Xircuits Spark Submit
Before proceeding, ensure that you have already configured your system to run Spark submit operations. If you can perform
spark-submit example.py
You're ready to proceed with this section.
Xircuits Spark Submit
Xircuits provides an user interface to submit Spark applications via custom remote run. Running it is simple:
- Create your spark application in the Xircuits canvas.
- Compile! Verify that the script has been generated.
- Run the script by going to the Run Options > Selecting
Spark
> selecting the Spark run type.
Video
If you have chosen cluster mode, your application should run in the Spark dashboard at localhost:8080
.
Video
Modifying the Spark Submit Parameters
You can update the Spark submit parameters by configuring the Xircuits remote submit config.
- Launch Xircuits with
xircuits --ContentsManager.allow_hidden=True
In the
View
panel, clickShow Hidden Files
. You should be able to see the.xircuits
directory.Open
.xircuits/config.ini
. You will see the remote submit configs.Under
[CLUSTER]
, you may add / modify the submit parameters as desired.

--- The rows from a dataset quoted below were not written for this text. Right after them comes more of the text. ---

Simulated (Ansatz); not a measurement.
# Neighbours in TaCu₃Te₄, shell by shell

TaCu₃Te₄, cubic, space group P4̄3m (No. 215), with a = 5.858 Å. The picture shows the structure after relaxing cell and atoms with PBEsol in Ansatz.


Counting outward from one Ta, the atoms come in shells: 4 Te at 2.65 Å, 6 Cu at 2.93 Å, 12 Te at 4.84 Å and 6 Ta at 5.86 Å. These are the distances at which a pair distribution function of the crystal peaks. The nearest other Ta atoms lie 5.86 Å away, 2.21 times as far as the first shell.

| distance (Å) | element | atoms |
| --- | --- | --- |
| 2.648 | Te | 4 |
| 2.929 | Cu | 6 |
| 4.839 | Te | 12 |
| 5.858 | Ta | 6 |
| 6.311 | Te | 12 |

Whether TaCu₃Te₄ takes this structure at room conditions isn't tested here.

For multiple lines, you will need to add a forward slash ( \ ). You also should not append the python script to the spark submit parameters as it is automatically added by Xircuits.
By default, the following are the configs set:
Spark Submit Local Config
[LOCAL]
name = LOCAL
command = $SPARK_HOME/bin/spark-submit
msg = Running Spark Submit using local mode
url = http://localhost:8088/
Spark Submit Cluster Config
name = CLUSTER
command = $SPARK_HOME/bin/spark-submit \
--py-files env_spark.zip \
--archives env_spark.zip \
--master yarn \
--conf spark.yarn.appMasterEnv.LD_LIBRARY_PATH='/usr/local/cuda-11.2/targets/x86_64-linux/lib/:$LD_LIBRARY_PATH' \
--conf spark.yarn.appMasterEnv.PYSPARK_PYTHON='/usr/local/bin/python3.9' \
--conf spark.yarn.appMasterEnv.PYSPARK_DRIVER_PYTHON='/usr/local/bin/python3.9' \
--num-executors=8 --executor-cores=1 --executor-memory=10G --driver-memory=10G \
--name cluster_mode \
--deploy-mode cluster \
--conf spark.rpc.message.maxSize=1024 \
--conf spark.driver.maxResultSize=10G
msg = Running Spark Submit using YARN cluster mode
url = http://localhost:8088/
You will need to first select the normal Run
before the Spark Submit
for the changes reflected in the Spark Submit dialog.